Texarkana venue hosts first public performance in 45 years
Texarkana native and composer John Tennison returned to his hometown to premiere a symphony at the Arkansas Municipal Auditorium at E. 3rd and Walnut Street. The symphony, which was called Texarkanon, premiered in the auditorium to increase awareness of its history and to showcase the viability of it as a music and art venue.
The Texarkanon symphony also made history as the first public performance to occur in the auditorium in 45 years. The format stood out in that all 17 hours of the 36-movement Texarkanon (Symphony for a Single Unprepared Piano) took place in one go starting at midnight. Those that attended were able to get a good sense of the huge and other-worldly sound that can come from a single piano when played at speeds approaching 4500 notes per second.
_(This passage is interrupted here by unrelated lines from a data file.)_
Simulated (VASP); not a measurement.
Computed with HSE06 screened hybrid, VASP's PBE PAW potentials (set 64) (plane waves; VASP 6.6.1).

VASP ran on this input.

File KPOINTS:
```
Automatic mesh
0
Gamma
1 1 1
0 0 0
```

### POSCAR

Built in the 1920s, the Arkansas Municipal Auditorium was the primary stop along the Louisiana Hayride Circuit, which had heavy influence on the formation of modern day rock & roll and country music. Musicians who have played there include Elvis Presley and Johnny Cash. The auditorium is now one of the most historical buildings in Texarkana and is on the National Register of Historic Places.
According to Tennison, Texarkanon was inspired by and is intended to call attention to Conlon Nancarrow, a Texarkana native and one of the most influential American composers of the 20th century. Nancarrow was born in 1912 in Texarkana and his father was mayor of Texarkana when the Arkansas Municipal Auditorium was first constructed and dedicated in 1928. After leaving town, Conlon Nancarrow went on to write music so complex that the only available technology at the time that could perform his music were player pianos, which is a type of mechanical piano.
Tennison said Nancarrow wrote music in the canon form, which featured up to 12 different tempos at the same time, referred to as a "12-part tempo canon." Tennison's Texarkanon symphony was also in the canon form and takes Nancarrow's compositional methodology to further extremes, in that it was an 88-part tempo canon. Like much of Nancarrow's music, Texarkanon is too rhythmically complex and fast to be performable by a human. So Tennison relied on a computer playing a digital piano for his creation.
The concert raised funds for the Arkansas Municipal Auditorium Commission, the non-profit organization responsible for the continuing restoration of the venue.